In addition to associations, we have a few other sub-points.

  • Association
  • Multiplicity
  • Navigability

Each one of those is needed in order to properly set up an association inside of a class diagram.

Association

We're going to talk about a high level Association, I'm going to give examples based off of this set of topic, guide, and tag. Using our current setup we can say

  • guide belongs to a topic
  • topic has many guides
  • guide has many and belongs to tags
  • tag has many and belongs to guides

How do we know that a topic has many guides and not the other way around? When we talk about those things that may seem kind of intuitive, however, the numbers are what give it away. That leads to how we need to understand multiplicity.

Multiplicity

Multiplicity is how we designate the direction of the relationship in regards to numbers. Right here we can see

  • Topic can have 1 or more guides. The way that we can see this is, the line from topic to guide says 1...*, that means that a topic can have one or more guides.

  • Going in the opposite direction, guide has an association line to topic. A guide is always going to have one topic. You see how we only have 1 by itself and there is no ...*, that means that a guide belongs to a topic. There is always going to be one topic for every guide.

  • We have a guide and it can have 0 or more tags. That means, if you think about building a blogging engine, you can create a guide. If you have a tag class attached to it, you may want to be able to create this guide with no tags or create it with any number of tags. That's a pretty standard way of setting up that type relationship. You would denote it exactly like how we have here, we would say a guide can have 0 to many tags.
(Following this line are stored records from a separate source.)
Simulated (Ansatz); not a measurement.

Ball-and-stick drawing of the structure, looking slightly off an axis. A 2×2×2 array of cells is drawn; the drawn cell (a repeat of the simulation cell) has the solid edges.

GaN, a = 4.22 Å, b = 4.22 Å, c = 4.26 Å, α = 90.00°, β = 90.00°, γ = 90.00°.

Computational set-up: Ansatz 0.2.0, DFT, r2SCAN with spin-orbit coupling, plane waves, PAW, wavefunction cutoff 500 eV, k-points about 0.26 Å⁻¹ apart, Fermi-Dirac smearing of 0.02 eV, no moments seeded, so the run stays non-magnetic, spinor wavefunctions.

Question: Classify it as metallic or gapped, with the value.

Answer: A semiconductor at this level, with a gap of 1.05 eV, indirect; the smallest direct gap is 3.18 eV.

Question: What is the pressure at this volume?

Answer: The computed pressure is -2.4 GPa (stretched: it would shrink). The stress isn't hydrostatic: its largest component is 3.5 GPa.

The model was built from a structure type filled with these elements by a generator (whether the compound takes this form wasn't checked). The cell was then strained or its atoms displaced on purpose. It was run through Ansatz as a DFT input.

  • There is always at least one guide for every tag. The tag, if you think about it in a blogging sense, are not going to live by itself. A tag has to have some guide that it was created for and added to in order to be alive, that's its dependency. It can also belong to many guides. Think of having multiple blog posts where you're talking about UML, you may add the tag UML, you would add that to the blog/guide. That means a tag can still have many guides, once we get into our detailed breakdown and go into how we would rebuild Twitter using a class diagram, we're going to see this type of relationship quite a bit.

Another more simplified way is, we can draw a line and put a star there. If we put a guide and connected it to tag, we could put a star where the tag is and most developers could see that we mean a guide can have many tags. That's another type of approach you will see often.

Navigability

Navigability deals with is how you can have one class communicate with any other class. This sets the rules for knowing how that communication can take place.

  • You can find all of the guides for each topic because topic is connected to guide
  • You can find all of the tags for a topic through a guide. Imagine that we add a topic, like UML, and underneath that, we had any number of guides. if you traverse and go from topic to one of the guides, you could get access to see all of the tags that are associated with that guide. You can do that for each one of the other ones, you can find a guide topic, you can find all the tags associated with a guide, etc.

This is a great time to point out why UML is so powerful. Imagine a situation where we didn't have UML., (UML was never invented) and we had to write out all of these associations so the developer would be able to understand it and translate it into code. Notice, we didn't have room to write all the different ways you could navigate from a topic to a tag using these 3 classes. Imagine taking a system that has several classes and all kinds of different relationships. It would be a very long list in order to build those and write out all navigation rules. With UML, you can visually see how each one of these elements is connected. You could pick one and then traverse the line to see what items it can navigate. If it can navigate to it here it should be able to do that in the code.